The scale must be greater than 1.0, otherwise it will increase gradient underflow. However, due to instability during training, the scale may drop below 1.0, causing a death spiral and ultimately crashing the entire training process.
You are right that instabilities during training could cause a “death spiral”.
However, I would rather recommend to fix the actual training instead of trying to limit e.g. the scaling factor as it also won’t save you from the actual failure.
Based on my testing with the model, a high total gradient norm may cause the loss scale to decrease progressively, potentially leading to a death spiral. As a solution, I have manually set the minimum scale to 1.0. Given enough time, the training process tends to stabilize, and the scale usually maintains a normal value of around 32.0. It would be beneficial to allow these developing models an opportunity to adjust their initial parameters.
Additionally, it is recommended that the scaler update function omits batches with NaN losses. My model occasionally produces NaN values due to mathematical operations, although this happens only 0.5 times per 1000 batches. Nonetheless, this could contribute to a death spiral as well.
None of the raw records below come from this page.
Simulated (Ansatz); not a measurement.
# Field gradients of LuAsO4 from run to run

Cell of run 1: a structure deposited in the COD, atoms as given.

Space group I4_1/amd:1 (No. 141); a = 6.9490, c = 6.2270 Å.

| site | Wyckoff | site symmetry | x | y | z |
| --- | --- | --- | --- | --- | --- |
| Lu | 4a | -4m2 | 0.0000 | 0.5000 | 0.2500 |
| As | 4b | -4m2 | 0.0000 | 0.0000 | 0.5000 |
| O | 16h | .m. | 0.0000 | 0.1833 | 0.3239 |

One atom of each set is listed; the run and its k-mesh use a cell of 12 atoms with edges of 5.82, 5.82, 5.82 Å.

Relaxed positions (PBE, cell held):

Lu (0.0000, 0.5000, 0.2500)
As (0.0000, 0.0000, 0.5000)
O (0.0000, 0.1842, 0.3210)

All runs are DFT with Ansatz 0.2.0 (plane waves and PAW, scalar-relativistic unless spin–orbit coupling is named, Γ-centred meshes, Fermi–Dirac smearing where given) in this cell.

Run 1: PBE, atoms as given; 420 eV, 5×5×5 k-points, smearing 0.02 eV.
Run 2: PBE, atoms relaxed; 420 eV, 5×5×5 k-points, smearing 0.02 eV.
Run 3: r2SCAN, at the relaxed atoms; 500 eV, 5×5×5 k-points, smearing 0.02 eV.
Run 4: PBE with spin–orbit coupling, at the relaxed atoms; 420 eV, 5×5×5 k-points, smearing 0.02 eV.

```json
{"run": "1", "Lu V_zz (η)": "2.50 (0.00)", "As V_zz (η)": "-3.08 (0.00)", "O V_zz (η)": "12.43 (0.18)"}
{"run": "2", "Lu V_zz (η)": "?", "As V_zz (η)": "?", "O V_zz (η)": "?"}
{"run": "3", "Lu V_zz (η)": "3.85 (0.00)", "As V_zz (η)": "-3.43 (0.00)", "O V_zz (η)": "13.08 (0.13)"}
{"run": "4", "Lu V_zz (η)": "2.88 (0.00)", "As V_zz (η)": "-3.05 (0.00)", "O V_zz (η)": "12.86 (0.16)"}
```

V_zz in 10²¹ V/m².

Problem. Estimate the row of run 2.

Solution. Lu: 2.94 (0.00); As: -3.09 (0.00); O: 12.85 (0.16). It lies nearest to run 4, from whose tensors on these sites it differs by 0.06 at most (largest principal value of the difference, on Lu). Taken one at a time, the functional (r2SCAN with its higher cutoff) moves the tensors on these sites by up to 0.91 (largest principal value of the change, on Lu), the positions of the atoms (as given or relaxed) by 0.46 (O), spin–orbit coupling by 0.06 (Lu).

Again, I would recommend trying to fix the actual NaN outputs or to skip the iteration manually in case these NaN outputs are created as it sounds as if you are trying to change the grad scaling util. to fix an already unstable training.
I would be interested to learn more about the high gradient magnitudes which are not caused by a huge loss or invalid outputs. I.e. in particular which operations seems to blow up the gradients causing the overflow during the scaling.
In my model, I employed torch.linalg.solve and torch.det, which can result in NaN values when the positive-definite condition is violated due to underflow.
The total gradient norm of my model is in the hundreds, and occasionally, it reaches the thousands. However, the loss and outputs seem valid, perhaps because I used torch.nn.utils.clip_grad_norm_, and my model functions well. I am curious to know if it is typical to have such a large total gradient norm.
I don’t fully understand this explanation. Is the gradient norm in the thousands before or after unscaling?
If afterwards, how would a low scaling factor cause an underflow? I also assume you are clipping the gradients after unscaling as described in this amp example?
I don’t know as I haven’t seen it before, but I’m also not familiar with your use case as you are already expecting to see NaN losses sometimes, which is also uncommon.
It’s the gradient norm in the thousands after unscaling.
I presume that in my model, the gradient norm oscillates, frequently soaring high and then plummeting low. The loss scale tends to decrease with a high gradient norm. However, when the gradient norm falls to a low level, the loss scale struggles to promptly recover to a higher value.